Pending home sales dropped 8.6 percent in June, falling 20 percent from the same period in 2021 while signaling a drop in closed contracts in the near-term, according to data from the National Association of Realtors.

Pending sales — which represent a home that has gone under contract but hasn’t yet closed — is just one key housing market metric to fall dramatically recently, with new home sales, existing home sales, and new residential construction all dipping under the weight of sky-high mortgage rates.

Pending sales saw a slight rebound in May, creeping up 0.7 percent after six straight months of declines, with June signaling a return to the trend of steady declines.

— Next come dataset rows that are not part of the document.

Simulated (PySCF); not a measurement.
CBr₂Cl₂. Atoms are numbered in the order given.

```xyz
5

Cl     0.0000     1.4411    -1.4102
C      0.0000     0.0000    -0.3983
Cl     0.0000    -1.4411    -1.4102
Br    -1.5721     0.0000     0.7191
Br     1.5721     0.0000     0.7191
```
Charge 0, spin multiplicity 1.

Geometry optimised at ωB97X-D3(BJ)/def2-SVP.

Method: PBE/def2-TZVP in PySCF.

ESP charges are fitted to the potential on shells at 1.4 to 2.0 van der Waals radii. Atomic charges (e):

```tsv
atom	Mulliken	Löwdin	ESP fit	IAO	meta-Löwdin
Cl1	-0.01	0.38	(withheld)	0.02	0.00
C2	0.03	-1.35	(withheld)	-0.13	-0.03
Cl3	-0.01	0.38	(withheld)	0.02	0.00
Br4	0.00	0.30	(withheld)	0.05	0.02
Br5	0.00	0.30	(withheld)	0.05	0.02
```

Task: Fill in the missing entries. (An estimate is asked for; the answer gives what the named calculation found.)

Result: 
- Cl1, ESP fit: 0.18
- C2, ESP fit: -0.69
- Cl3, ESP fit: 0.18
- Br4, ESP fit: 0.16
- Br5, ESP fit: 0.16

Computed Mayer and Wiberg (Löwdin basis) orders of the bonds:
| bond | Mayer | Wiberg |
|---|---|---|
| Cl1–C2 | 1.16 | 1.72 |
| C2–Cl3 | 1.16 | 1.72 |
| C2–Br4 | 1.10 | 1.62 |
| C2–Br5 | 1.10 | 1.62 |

Lawrence Yun | Photo credit: NAR

“Contract signings to buy a home will keep tumbling down as long as mortgage rates keep climbing, as has happened this year to date,” said NAR Chief Economist Lawrence Yun. “There are indications that mortgage rates may be topping or very close to a cyclical high in July. If so, pending contracts should also begin to stabilize.”

Buyers are pulling back as homes become more and more costly. According to the NAR, buying a home in June 2022 was about 80 percent more expensive than buying one in June 2019, meaning nearly a quarter of the buyers who purchased property in June 2019 no longer earn the qualifying income to purchase one today.

“Home sales will be down by 13% in 2022, according to our latest projection,” Yun said. “With mortgage rates expected to stabilize near 6% and steady job creation, home sales should start to rise by early 2023.”

Some experts saw the slow down as a welcome sign of a much needed market shift necessary to cool down a market that saw no signs of stopping over the past two years.

George Ratiu | Credit: Realtor.com

“Looking ahead, a slowdown in economic activity and pullback in business investments could lead to a moderation in the pace of mortgage rate gains, as investors shift allocations toward the safety of bonds,” George Ratiu, senior economist at Realtor.com said in a statement. “Combined with the increase in housing supply, we could see improved opportunities for homebuyers later in the year. The bottom line is that we are seeing a welcome shift for a housing market in need of a refresh.”

All geographic regions of the country saw declines in contract signings, with the Pending Home Sales Index falling 6.7 percent in the Northeast, 3.8 percent in the Midwest, 8.9 percent in the South, and 15.9 percent in the West.